Sports Stories Scholar and author Thabiti Lewis ’90, ’91W (MA) says the tales we spin about sports can illuminate, as well as transform, some common assumptions about black men. Interview by Karen McCally ’02 (PhD)
master_class (Illustration: David Cowles for Rochester Review)

Thabiti Lewis ’90, ’91W (MA)

St. Louis, Mo.

Majored in English and History

Associate professor of English at Washington State University Vancouver, and author of Ballers of the New School: Race, Sports, and American Culture (Third World Press, 2010).

When I was 12, and in middle school in St. Louis, our school had a great basketball team. But you had to pay to go to the games, and I rarely had extra spending money. One day our class got to go to the game. But the deal was that our teacher wanted everyone to write about the game. After we turned our work in, the vice principal, who was also the team’s coach, read my piece and summoned me to his office. He said: “I want you to be the school reporter. You’re going to write about the team. You’ll get to travel with the team and go free to all the games.” And I realized, at the age of 12, the privilege that comes not just with knowing about sports, but with having a skill that wasn’t physical. I said, “Hey, I can write my way out of the classroom!” That always stuck with me.

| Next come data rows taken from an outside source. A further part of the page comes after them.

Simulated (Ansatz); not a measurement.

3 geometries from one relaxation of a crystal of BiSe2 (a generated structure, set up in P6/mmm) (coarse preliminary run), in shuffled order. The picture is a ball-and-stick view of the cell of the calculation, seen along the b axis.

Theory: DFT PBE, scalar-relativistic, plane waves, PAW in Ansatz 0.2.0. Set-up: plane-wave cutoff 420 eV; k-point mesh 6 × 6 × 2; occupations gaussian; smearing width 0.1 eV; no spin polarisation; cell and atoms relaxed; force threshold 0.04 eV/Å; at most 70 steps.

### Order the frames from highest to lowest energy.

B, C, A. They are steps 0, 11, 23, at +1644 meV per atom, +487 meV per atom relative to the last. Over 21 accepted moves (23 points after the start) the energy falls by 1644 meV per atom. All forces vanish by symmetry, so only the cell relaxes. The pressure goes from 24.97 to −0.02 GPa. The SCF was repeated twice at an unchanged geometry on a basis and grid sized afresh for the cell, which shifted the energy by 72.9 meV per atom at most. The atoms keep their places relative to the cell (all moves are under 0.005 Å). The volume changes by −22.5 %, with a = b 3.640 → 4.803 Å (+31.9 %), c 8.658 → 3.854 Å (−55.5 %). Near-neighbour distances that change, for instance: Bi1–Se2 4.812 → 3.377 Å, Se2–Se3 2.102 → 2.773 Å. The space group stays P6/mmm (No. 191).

I was always a very good student but also a very good athlete. Because of my athleticism, I was permitted to engage and reveal my intellectual ability without repercussions like bullying or people picking on me. Because they respected my athleticism, my intellectual endeavors were, to use a word I don’t like, tolerated.

One of the more privileged positions in the sports world is that of the writers. One of the major problems regarding diversity is that if you look at the number of sports editors and sports writers, they’re completely imbalanced in terms of both race and gender. Therein lies the question, Who’s spinning these tales?

There’s a narrative among sports writers and commentators, and it’s not necessarily conscious. When you read or listen to the commentary, you notice there’s often a divergence between the way white and black athletes are discussed or written about. For example, white quarterbacks are more likely to be described in terms of their mental game. And while there are more black quarterbacks these days, they’re more likely to be described in terms of their physical abilities. But the more “athletic” athlete is not necessarily the athlete of color.

The media success of Tiger Woods is due in part to his construction of a nonracial persona. We haven’t transcended race in the way that we sometimes say we have, given the fact that he even needed to say, “Well, look, I’m ‘cablinasian’ [a term Woods derived by combining Caucasian, Black, (American) Indian, and Asian] Since his infidelities were revealed, he’s gone from a nonracial, neutral figure to a point where photographs of him in the media have been darkened.

One the other hand, someone like Dennis Rodman was able to exploit certain stereotypes of black men as aggressive. This is a guy who wasn’t a big scorer, but he found a way to make himself really visible, and really marketable. It’s a shame that it worked. This stereotype has legs, and it will continue to have legs when people profit from it.